The macro-economy of Vietnam in 2013 is still challenged by myriad issues including the heavy burden of fees and taxes and the many bad debts caused by state-run enterprises, an advisory group for macro-economic policies remarked in their report released Thursday.
While recognizing several achievements made in 2012 such as decreased inflation and trade surplus, the group, consisting of members of the National Assembly Economic Committee, said Vietnam still fails to prove it can join the global value chain when the manufacturing sector posts a trade deficit.
Vietnam enjoyed an export bonanza in 2012, but this was mostly due to Samsung, whose manufacturing plant in northern Bac Ninh Province exported a huge number of mobile phones and devices.
Still, Vietnam raked in modest value-added from these exports since its role in the production was assembling the spare parts produced by or imported from South Korea, home to the electronics giant.
South Korea has thus become the second largest market where Vietnam has suffered a trade deficit. The country imported some US$10 billion worth of imports from South Korea last year, the report shows.
Meanwhile, Vietnamese exports to several traditional markets such as the EU, the US, and Japan remain on the rise, but this is not good news either.
“This can be explained by the fact that Vietnamese products belong to the low-value segment, which can meet normal demand at these markets. In the meantime, China has given up on this segment to switch to those with much higher value,” the report states.
Loss-making state companies
The report also points out that the state-owned enterprises (SOE) have caused a considerable amount of bad debts for the credit system.
As many as 30 out of 85 state corporations and groups currently have a debt-to-equity ratio larger than 3, which is the safe limit.
Remarkably, seven SOEs have a ratio that is larger than 10.
Total loans of the 12 state economic groups amount to nearly VND218.74 trillion, or US$10.32 billion. Many SOE giants are in the list of debtors: PetroVietnam, with an outstanding debt of VND72.3 trillion, EVN, with VND62.8 trillion, and Vinacomin, with VND19.6 trillion.
Data from the National Committee for Financial Supervision shows that the total nonperforming loans owed by the SOEs as of the end of last year accounted for 11.82 percent of the total figures recorded at credit institutions under the national system.
Based on this data, researchers said that the total bad debts of the SOEs amount to some VND24.95 trillion. This does not include the VND19.8 trillion bad debts Vinashin owed local credit institutions in 2010.
Reducing the number of SOEs
The report also says that the budget collection and public spending of the Vietnamese government is also higher than other countries.
“The burden of taxes plus other difficulties in the business environment have left negative impacts on business activities,” the report states.

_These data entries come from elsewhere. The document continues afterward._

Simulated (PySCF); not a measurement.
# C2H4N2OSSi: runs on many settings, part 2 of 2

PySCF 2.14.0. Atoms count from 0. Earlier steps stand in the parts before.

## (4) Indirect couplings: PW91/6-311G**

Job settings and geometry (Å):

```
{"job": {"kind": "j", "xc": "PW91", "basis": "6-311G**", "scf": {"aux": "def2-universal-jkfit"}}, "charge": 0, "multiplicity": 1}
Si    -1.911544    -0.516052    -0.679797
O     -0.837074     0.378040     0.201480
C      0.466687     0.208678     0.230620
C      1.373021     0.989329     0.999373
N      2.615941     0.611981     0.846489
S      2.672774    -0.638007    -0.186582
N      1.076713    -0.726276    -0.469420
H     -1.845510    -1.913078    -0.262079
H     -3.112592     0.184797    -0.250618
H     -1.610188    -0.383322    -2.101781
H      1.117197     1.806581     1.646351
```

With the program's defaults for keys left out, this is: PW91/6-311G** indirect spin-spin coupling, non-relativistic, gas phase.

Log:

Businesses in Vietnam have to complete tax-paying procedures 32 times per year, and spend a total of 872 hours a year only to complete tax paperwork, the report states, citing data from the World Bank’s 2013 Business Environment Report.
The report recommends that the number of state companies should be cut to boost the SOE restructuring process.
The country should also reduce taxes and fees and ensure that businesses will be able to predict the bank interest rate fluctuation to plan their business strategies.
The government should also cut public spending, while the SOEs should take a narrower role in the national economy, such as only providing special and important services, the report says.